What is holiday pay?

Holiday pay

Holiday pay is not just a payment to employees while on annual leave. Holiday pay implies multiple meanings:

  • The leave payment while an employee is on annual leave or public holiday.
  • 8% of their gross earnings to casual employees at the end of engagement.
  • 8% of their gross earnings to permanent employees during 12-month period from their start.

Ordinary weekly pay and Average weekly earnings

An employee on annual leave must get paid more than Ordinary weekly pay and Average weekly earnings.

  • Ordinary weekly pay is the amount that employee receive for an ordinary working week. It includes productivity and incentive payments, such as commission, regular overtime, and cash value of board for employee’s package. But it does not include discretionary and one-off payments.
  • Average weekly earnings are the gross earnings for the previous 12months, divided by 52. These include paid leave, certain allowances, overtime productivity, and incentive payments, such as commission, first-week compensation for a work-related injury, and the cash value of board for employee’s package. But these do not include payments not covered by the employment agreement, such as discretionary payments, weekly compensation from ACC, and reimbursement payments or allowances for work-related expenses, such as business trips, meal, and tool allowances.

Payment

Holiday pay has to be paid if employees are entitled to be paid holiday pay before starting a period of annual leave, unless employees agree that they are to be paid on the day they would normally be paid if they were not on leave or the employees were terminated from employment.
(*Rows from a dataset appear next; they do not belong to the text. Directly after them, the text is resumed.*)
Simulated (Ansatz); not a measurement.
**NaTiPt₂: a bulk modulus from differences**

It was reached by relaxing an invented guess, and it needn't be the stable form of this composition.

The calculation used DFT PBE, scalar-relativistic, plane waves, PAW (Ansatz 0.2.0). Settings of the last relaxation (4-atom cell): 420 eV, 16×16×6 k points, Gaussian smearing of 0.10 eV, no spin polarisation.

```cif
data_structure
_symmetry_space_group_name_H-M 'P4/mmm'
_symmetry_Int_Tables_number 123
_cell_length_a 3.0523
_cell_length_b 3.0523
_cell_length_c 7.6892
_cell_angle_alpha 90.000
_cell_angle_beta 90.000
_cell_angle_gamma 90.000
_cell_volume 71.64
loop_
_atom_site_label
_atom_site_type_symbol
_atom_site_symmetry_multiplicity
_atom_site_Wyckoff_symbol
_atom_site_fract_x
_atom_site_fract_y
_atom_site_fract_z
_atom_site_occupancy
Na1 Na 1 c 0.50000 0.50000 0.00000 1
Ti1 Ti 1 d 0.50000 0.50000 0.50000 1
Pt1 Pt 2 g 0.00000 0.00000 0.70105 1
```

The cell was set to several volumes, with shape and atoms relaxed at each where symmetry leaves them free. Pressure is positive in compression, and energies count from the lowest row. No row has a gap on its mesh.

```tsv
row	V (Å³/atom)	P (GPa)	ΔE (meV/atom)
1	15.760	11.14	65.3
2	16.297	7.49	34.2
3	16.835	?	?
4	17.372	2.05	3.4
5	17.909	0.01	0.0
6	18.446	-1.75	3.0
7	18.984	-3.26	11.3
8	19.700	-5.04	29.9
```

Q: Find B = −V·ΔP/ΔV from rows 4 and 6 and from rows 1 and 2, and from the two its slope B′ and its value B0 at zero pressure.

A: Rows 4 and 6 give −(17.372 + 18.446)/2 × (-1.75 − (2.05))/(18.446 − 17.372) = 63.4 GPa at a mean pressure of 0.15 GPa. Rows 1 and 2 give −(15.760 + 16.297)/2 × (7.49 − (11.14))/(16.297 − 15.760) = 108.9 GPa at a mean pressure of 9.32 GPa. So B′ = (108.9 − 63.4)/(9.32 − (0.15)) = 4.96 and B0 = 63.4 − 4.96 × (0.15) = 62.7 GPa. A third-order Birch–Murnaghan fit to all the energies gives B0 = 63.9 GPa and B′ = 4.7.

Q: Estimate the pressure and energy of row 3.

  • Holiday pay on termination: If the employee’s employment terminates within 12months or before the employee qualifies for annual leave, 8% of gross earnings must be added to their final pay. Any payment for holidays taken in advance, and any holiday pay which has been paid with ordinary pay should be deducted.
  • Pay as you go: Holiday pay can be included in ordinary pay if there is a genuine fixed-term employment agreement for less than 12 months or it is impractical to provide 4 weeks annual leave because the work is too irregular. For holiday pay in ordinary pay, it should be agreed to in the employment agreement. The payment should be an identifiable (e.g. noted on the pay slip) and at least 8% of gross earnings.

If you used “pay as you go” holiday pay incorrectly, and employees works for more than 12months, the employee will be entitled 4 weeks paid annual leave, even if they received holiday pay during the first period. It means they get paid twice for annual leave earned in the first year.